Dyeing Cotton Fabric Is An Ancient Indian Art

THE NEXT time you see a kalamkari sari, treat it with respect, for it employs an ancient technique of dyeing cotton fabric, and the patterns are traditional. India’s fabric trade goes back to the Phoenicians who are believed to be the first foreign merchants to come into India (Gujarat), and what attracted them most were Indian cotton fabrics.

Cotton cultivation may have begun in India, but it spread over a wide geographical region. From early times, silk was regarded as a sumptuous fabric, while cotton played a more utilitarian role. The major problem with silk is that it requires delicate handling during the process of reeling so as to get a uniform thickness. With cotton the problem involves bonding the dye to the fibre. To absorb the dye, cotton fibre has to be treated with a variety of substances, so that the desired colour ingredients can penetrate the fibre and become permanently insoluble.

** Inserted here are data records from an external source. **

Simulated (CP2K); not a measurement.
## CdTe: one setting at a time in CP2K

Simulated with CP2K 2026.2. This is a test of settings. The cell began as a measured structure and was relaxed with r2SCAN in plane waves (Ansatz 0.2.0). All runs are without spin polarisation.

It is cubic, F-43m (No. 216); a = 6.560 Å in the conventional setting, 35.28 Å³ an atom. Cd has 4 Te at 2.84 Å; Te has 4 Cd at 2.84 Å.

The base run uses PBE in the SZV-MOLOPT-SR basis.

Mordanting techniques Treatment of a fabric before it is dyed is known as mordanting and Indian mastery over this process gave Indian finished products a superiority in the trade. Some of the major mordanting centres in India were in Gujarat and at Masulipatnam, Kalahasti, Pulicat and the Tanjore region on the Coromandel coast. At these centres Indian artisans developed and perfected various techniques of dyeing decorative patterns on cotton using vegetable colours.

Basic techniques for mordanting cotton varied only in that in Gujarat wooden blocks were used for stamping, while on the Coromandel coast the transfer technique and the brush or pen were preferred. Each market had its own layout, motifs and colour and these had to be adhered to rigidly in order to ensure successful sale. Gujarati cottons were sold mostly in African and Persian Gulf ports and in Indonesia, while prime outlets for the southern cottons were Malaysia, Indonesia and the Philippines.

Kalamkari is used exclusively for cotton fabrics. The technique incorporates patterns on fabrics through dyes and not through the loom. Ochre is a colour that cotton takes on easily, but for other colours to be absorbed the fabric has to undergo mordanting as the chemical reactions that follow would allow cotton fibres to absorb the desired hue. A fragment of mordant-dyed cotton fibre has been found in Moenjodaro — proof of the antiquity of the process.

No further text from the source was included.